On two 6–3 votes, the city council Tuesday endorsed ballot language and a legal analysis that backers of a landmarks ordinance initiative said misrepresents their proposal.
Councilmember Betty Olds, who dissented along with Kriss Worthington and Dona Spring, said she was particularly concerned that the council was voting on language they’d just been given.
“City staff is continuing their line of giving us the facts so late that we don’t have time to make an informed decision,” she said moments after Mayor Tom Bates had gaveled the session to an end.
“(Deputy City Attorney) Zac Cowan made so many changes, it’s hard to tell what we were voting on. This is not being very transparent.”
The language in question will face voters when they decide in December whether or not to vote for what is now officially described as the “Landmarks Preservation and Demolition Permit Applications Ordinance.”
Tuesday night’s vote followed a public comment session in which every speaker criticized Cowan’s proposed language for the text that will appear on the ballot itself and for the city attorney’s “impartial analysis” that will be distributed in the voter information booklets that will be sent to all registered voters.
Speakers included Laurie Bright and Roger Marquis, the two principal sponsors of the initiative, former Mayor Shirley Dean, mayoral candidate Christian Pecaut, Landmarks Preservation Commission (LPC) member Jill Korte, former LPC members Patti Dacey (recently ousted by Councilmember Max Anderson) and Becky O’Malley (Daily Planet executive editor), as well as several members of the Berkeley Architectural Heritage Association (BAHA).

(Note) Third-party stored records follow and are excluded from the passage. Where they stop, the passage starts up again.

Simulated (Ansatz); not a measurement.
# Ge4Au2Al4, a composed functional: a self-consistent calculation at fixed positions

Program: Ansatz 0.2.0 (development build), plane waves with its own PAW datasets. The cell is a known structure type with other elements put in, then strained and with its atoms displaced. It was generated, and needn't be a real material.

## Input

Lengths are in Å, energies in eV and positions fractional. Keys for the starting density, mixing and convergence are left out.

The critics charged that Cowan’s language aimed to put a negative spin on the ordinance, and failed to mention the law’s positive impacts.
John McBride, a BAHA activist, argued that Cowan erred in his analysis by warning that the city might be sued in the event both the initiative and Proposition 90, a statewide ballot measure, are approved in the November elections.
Cowan wrote that the city could be sued for any loss in property value if Prop. 90 passes, a measure billed as barring eminent domain actions by governments that seize land for private development.
Lesser-advertised provisions of that measure also allow suits for any government actions, other than those conducted for public safety and welfare, that result in diminished property values.
“We are speculating on a possible law,” said McBride, arguing that the analysis should only focus on existing statutes.
Dean, who at the time of the meeting was considering a possible run against Mayor Tom Bates, said the council’s actions were “the most unbalanced and unfair I’ve ever seen.”
Three votes followed.
First, given the legally mandated choice of adopting the initiative language themselves or sending it to the ballot, the council voted for the latter option, with Kriss Worthington dissenting.
Next came a vote on the ballot language, the maximum-of-75-words descriptive text that appears on the ballot itself.
Cowan’s language was adopted, along with a minor tweak drawn from an alternative proposal submitted by BAHA.
That language was passed on a six-three vote, with Olds issuing a stinging dissent: “I have never from the time I have been on this council seen anything come before us at the last second like this. My poor old brain has a hard time wrapping itself around this. It’s all a mess. We should have allowed the people more time” to comment.
More debate followed about the analysis language, with two more minor tweaks.
Questioned by Gordon Wozniak, Cowan said he was legally obliged to include the caution about the potential impacts of Prop. 90. “We’re obligated to give you the full picture, warts and all, the good points and the bad points” said the lawyer.
Finally, on another 6-3 vote, the analysis was accepted.
A copy of final versions of the ballot language and the analysis, as well as the initiative itself, is available on the city’s web site at www.ci.berkeley.ca.us/Elections/measures/2006/lpotta.pdf.
The next stage for proponents and opponents is the drafting of the arguments that will accompany the analysis in the voter pamphlet. Drafts with a maximum of 300 words must be submitted to Acting City Clerk Sherry Kelly today (Friday).
Once Kelly verifies that they fall within the length requirement, the drafts are then sent to the opposing sides, which will have until next Friday to draft a 250-word rebuttal.
Following a public comment, the final drafts must be submitted to the Alameda County Registrar of Voters by Aug. 24, said Bright, who was busily drafting the proponent’s version.
Bright said he doesn’t know who will draft the opposing version. “The names of both sides are kept confidential,” he said.
Bright said he expects someone from the council to prepare the opposition draft, given that the same 6-3 majority in Tuesday’s votes had approved the first reading of a rival landmarks ordinance from the mayor and Councilmember Laurie Capitelli.